I have manage to reverse engineer the SKU 26106 5xCree 15W driver board from DX and made a schematic. I have also identified the switching regulator on the board, that's AS2001 from Anisem:)
Having done this, I verified that the regulator also will work fine for 12V battery voltage. The only modification needed is to change the value of the series resistor R4(marked with a circle) from 150ohm to 1Kohm. This is the large 1206 resistor marked "151". this is a zener shunt regulator, and will draw about 50mA with a 150ohm resistor and generate too much heat. It could work still, but I would not recomend it.
The switching reguator is spesified up to 15V, and the other components is not a problem. The only thing is that the input voltage needs på be lower that the output voltage for the LED's.
The switching transistor can handle 30V, and the peak voltages are actually lower with 12V supply voltage. The power dissipation should also be lower because the current is reduced.

If a driver without the 5 modes is needed, just move the LED- wire to the sense resistors (R1/R12). Then the mode switch is disabled.

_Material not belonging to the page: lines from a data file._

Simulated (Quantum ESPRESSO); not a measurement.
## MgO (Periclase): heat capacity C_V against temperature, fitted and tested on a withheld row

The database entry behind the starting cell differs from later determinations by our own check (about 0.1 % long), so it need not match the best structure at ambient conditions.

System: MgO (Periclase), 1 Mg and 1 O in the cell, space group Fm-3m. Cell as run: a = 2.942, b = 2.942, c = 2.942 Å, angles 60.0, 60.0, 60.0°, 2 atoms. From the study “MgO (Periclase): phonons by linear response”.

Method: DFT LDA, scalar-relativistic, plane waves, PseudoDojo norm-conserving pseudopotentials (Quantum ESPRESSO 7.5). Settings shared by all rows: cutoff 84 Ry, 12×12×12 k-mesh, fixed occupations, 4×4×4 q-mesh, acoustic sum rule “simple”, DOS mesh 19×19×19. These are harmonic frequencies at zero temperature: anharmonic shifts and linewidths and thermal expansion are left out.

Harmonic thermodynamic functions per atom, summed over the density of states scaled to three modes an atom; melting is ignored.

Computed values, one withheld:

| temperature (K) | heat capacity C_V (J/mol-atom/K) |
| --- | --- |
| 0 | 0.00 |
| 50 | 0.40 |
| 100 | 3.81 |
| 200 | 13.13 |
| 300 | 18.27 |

Hope anyone else finds this useful. I was wondering if I could use this board on a 12V battery, and now I know:)

Edit
Here is link to the schematics, that I converted to jpg:
http://img511.imageshack.us/img511/3064/driverboard15w.jpg


A short discription on how it works:
- U2 is the controller/ASIC that is used to make the modes.
- R6/C4/C2 is timing for mode switiching
- R4/D3 is a 5V shunt voltage regulator
- U1 is the boost switching controller (AS2001)
- T1/T2 is drivers to speed up the gate switching and reduce switching losses
- L1/D1/Q1/C1 is the boost circuit
- D5 will limit max. output voltage when the LED is disconnected or Q2 switched of, to avoid overvoltage on Q1
- Q2 is the current switch to controll the PWM/blinking for the modes
- R1/R12 is current sens resistors, with a constant 0.5V drop
- C5/R11 controls the switching frequency
- R9 controls the output drive current on pin5
- C6 is reference voltage filter cap
- C7/R10 is soft start timing

Hope this will help someone. This is a nice and flexible circuit that easily can be modded:)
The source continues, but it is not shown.